Tomorrow’s the day.
The hype for this game — in my little world, anyway — has been intense, and with good reason. It’s truly unlike any other game, both in construction and in scope. Nothing exists until you (or someone else) discovers it. Planets, environments, flora, fauna, it’s all built on the fly, procedurally, the moment you encounter it. Once a gamer has discovered it and uploads her findings to the “atlas,” it becomes permanent and available to all other gamers.
It’s been a long wait — more than a year, for me — but as usual, some spoonhead decided to spoil it for others.
Last week, one gamer got his hands on a copy. He uploaded videos of his gaming sessions, knowingly spoiling surprises for thousands, thereby winning bragging rights as Gaming’s Biggest Douche. He also claimed that he reached the center of the galaxy — the game’s purported goal — in 30 hours. That length of play seems short, but so what? There’s always going to be some gamer whose twitch muscle response time is best measured in nanoseconds, some gamer who has more time on her hands than those of us who have families and lives, so “winning” No Man’s Sky is not part of my expectation package.

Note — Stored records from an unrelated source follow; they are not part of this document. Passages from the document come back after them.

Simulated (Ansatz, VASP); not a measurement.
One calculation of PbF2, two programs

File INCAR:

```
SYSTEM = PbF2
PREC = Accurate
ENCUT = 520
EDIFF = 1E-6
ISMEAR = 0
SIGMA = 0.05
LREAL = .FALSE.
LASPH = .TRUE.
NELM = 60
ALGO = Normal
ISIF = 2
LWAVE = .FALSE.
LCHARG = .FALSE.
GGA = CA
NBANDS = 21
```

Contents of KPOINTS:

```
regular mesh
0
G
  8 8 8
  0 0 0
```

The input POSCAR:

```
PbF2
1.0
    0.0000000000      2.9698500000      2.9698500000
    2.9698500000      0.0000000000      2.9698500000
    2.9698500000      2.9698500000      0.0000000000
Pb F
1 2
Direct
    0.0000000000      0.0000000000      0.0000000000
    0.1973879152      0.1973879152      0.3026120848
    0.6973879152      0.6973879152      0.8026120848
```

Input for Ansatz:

My expectations are still high, though.
I expect the game to be wholly immersive: if you see it, you can go there; no artfully placed walls or cliffs to keep you inside areas crafted by developers. I expect it to be hi-def, gorgeous, yet hearken back to the sci-fi paperback cover art of my youth; a mash-up of Paul Lehr, Eyvind Earle, and Roger Dean. I expect the gameplay to be flexible, with some activities that I can dip into for an hour or so, and others that will keep me playing all day.
Mostly, I expect this game to be something that will stay loaded on my console for years, rather than a few months. With its open universe concept, variable activity types, limited DLC money-grabs, and complete non-reliance on any PvP ThunderDome mayhem arenas, No Man’s Sky promises to be exactly what I’ve been looking for.
See you on the other side.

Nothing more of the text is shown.